O.K. Tero, lets talk. First up every paper in the world has a slant, as long as you know that and know what the slant of the particular paper is then you can for the most part get past it. For instance noone in their right mind could claim that the Wall Street Journals coverage of the CDMA question in general and QCOM in specific could be called neutral. They did a hatchet job from the beginning and are still doing it in the end. By the same token noone could claim that the CDG is an impartial spectator and commentator. If you take the average of their views and filter the information then you can find a kernal of truth. If you take the word of ANY paper as inviolat then you are not as smart as you seem to patently be.

If you look at all of the major advances that QCOM and its associated engineers have made (and patented) they for the most part happened before 1992. So when your Finnish university began its research it was already standing on the shoulders of those advances. That is pure timeline. On a purely technological standpoint lets consider what has happened since then. I would be willing to bet a years salary that the QCOM engineering team has not stood still. They have a vested interest in advancing CDMA in general and IS-95 as a specific flavor. Since they had at least 3 years of head start (QCOM started in '89 right?) they would most likely have made better progress than someone who only started in '92. It had nothing to do with talent, it has to do with focus and momentum.
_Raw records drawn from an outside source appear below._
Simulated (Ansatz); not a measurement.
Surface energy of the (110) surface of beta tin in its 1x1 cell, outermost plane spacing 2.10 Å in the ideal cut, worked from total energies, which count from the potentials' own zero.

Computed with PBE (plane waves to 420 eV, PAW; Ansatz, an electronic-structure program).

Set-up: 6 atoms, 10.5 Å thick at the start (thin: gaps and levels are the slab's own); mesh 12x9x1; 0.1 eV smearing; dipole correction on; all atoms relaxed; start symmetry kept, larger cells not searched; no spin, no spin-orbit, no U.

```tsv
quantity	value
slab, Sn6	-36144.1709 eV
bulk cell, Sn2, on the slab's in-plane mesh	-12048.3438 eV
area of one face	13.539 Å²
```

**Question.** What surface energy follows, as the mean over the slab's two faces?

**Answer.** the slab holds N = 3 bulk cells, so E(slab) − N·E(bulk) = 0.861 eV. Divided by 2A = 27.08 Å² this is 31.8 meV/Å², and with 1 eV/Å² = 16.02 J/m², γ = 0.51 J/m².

You say that the large Asian conglomerates did not make any significant mark into the GSM market. In the past it has been said here on the thread that if you started from scratch and had no patents to trade then a liscence for GSM would be much more expensive than one for IS-95. This is because the IPR for GSM is spread all across the major European companies that produce it. In that atmosphere you CANNOT call GSM an open standard that anyone but a select few have any chance of producing. In your other point on that thread of thought you say that the major Asian conglomerates have accepted GSM. I saw NTT, but I also saw that Denso (a division of Toyota I believe) Sony, Matsushita, Hyundai, Samsung, and LG all accepted CDMA. If those aren't some of the larger conglomerates of Asia then please point out who is.

And last but not least let's talk profit margins and production capacities. QCOM never made a phone before last year, and now they have announced around 600k per month with an eventual target of 700k+ per month. I think that you had better get your facts straignt before you come back in the deep end of the pool.